Super Mario 64 FPS, a parody of the classic Nintendo 64 (N64) launch title that gives Mario a gun, is growing a dedicated speedrunning community. People have been comparing their Super Mario 64 clear times for years now and it has one of the largest speedrunning communities in the gaming landscape. Aside from how popular and important Super Mario 64 is in the gaming world as a whole, Mario’s first 3D adventure also has several bugs and glitches that make Super Mario 64 runs exhilarating to watch. Bugs like wall clips and an uncapped speed limit for Mario’s backward momentum has also led to an incredibly competitive cutthroat (but still friendly) competition as to who can get to the end of a run the fastest.
There are different categories of speedruns for any game, but Super Mario 64 has several. Any percent runs task players to get to the end of the game no matter how much progress is actually made in comparison to doing a regular play-through. These are pretty standard across the speedrunning landscape. Super Mario 64’s speedrun categories are broken down into the number of stars collected before the big Bowser boss fight. Speedrun.com organizes its runs into five categories: zero star, one star, seven star, 70 star, and 120 star races. The minimum number of stars needed to complete Super Mario 64 in a normal playthrough is 70, while a 100% playthrough requires all 120 stars in the game to be collected.
Super Mario 64 FPS was recently featured by Polygon and a video from MixMorris (the creator of Super Mario 64 FPS) shows the thought process that went into creating the violent but wacky speedrunning sensation. “What if we turned Mario from an innocent Italian pipe cleaning plumber into a cold-blooded, gunslinging American?” pondered MixMorris. This resulted in a wild Mushroom Kingdom killing spree that has a world record clear time of 34 minutes and 21 seconds by Falsepog, a Scottish speedrunner.

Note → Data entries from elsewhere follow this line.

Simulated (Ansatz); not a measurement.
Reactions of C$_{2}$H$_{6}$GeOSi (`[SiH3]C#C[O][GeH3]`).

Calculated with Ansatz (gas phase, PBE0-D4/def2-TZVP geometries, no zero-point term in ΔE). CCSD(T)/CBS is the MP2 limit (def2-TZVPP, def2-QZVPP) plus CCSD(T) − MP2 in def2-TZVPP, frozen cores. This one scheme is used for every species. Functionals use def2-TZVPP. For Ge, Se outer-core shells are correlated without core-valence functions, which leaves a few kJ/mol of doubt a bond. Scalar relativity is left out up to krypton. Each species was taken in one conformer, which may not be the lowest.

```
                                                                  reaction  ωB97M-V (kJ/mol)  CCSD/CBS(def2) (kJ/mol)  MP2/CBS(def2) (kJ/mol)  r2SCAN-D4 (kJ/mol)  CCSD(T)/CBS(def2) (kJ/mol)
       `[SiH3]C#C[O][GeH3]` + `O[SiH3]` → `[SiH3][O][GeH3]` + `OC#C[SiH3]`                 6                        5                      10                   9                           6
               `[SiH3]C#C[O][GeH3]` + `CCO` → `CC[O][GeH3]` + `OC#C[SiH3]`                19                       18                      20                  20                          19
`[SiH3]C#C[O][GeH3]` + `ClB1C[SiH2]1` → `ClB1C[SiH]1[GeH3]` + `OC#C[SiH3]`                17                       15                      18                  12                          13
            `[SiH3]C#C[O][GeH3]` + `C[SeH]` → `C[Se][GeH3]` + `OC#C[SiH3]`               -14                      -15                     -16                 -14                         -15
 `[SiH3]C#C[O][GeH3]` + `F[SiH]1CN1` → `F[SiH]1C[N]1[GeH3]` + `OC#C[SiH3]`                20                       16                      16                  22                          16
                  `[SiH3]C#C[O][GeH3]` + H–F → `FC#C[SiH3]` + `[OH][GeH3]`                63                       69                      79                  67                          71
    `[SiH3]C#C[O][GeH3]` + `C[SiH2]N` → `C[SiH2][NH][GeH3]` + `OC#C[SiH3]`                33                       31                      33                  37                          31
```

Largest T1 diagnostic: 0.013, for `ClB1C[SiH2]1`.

This isn’t a mod of the original N64 3D platformer. Instead, Super Mario 64 FPS is a fan creation made in the Unity engine. The game was built for PC but is also available to download on Mac and Linux computers, albeit in a less polished and untested state. The game features similar glitches to its progenitor as well as some unique imperfections that can make Mario invisible or make Mario die for no particular reason. People have been doing runs of Super Mario 64 FPS since the beginning of the year with the latest and fastest run being posted to Speedrun.com today.
The concept of equipping Mario with realistic guns is hilarious. There have been official Nintendo games that have Mario firing weapons like Mario + Rabbids Kingdom Battle and, of course, the Super Smash Bros. series, but shaking up the scene of such a significant Super Mario experience can come from nowhere else except the fans. The rising popularity of the Super Mario 64 FPS and its speedruns may bring the project into Nintendo’s gaze, though, and the Big N hasn’t been too kind to fan-made interpretations of their intellectual properties, especially games that are playable. This notoriety could result in MixMorris getting an infamous cease and desist from Nintendo despite the parody game’s popularity.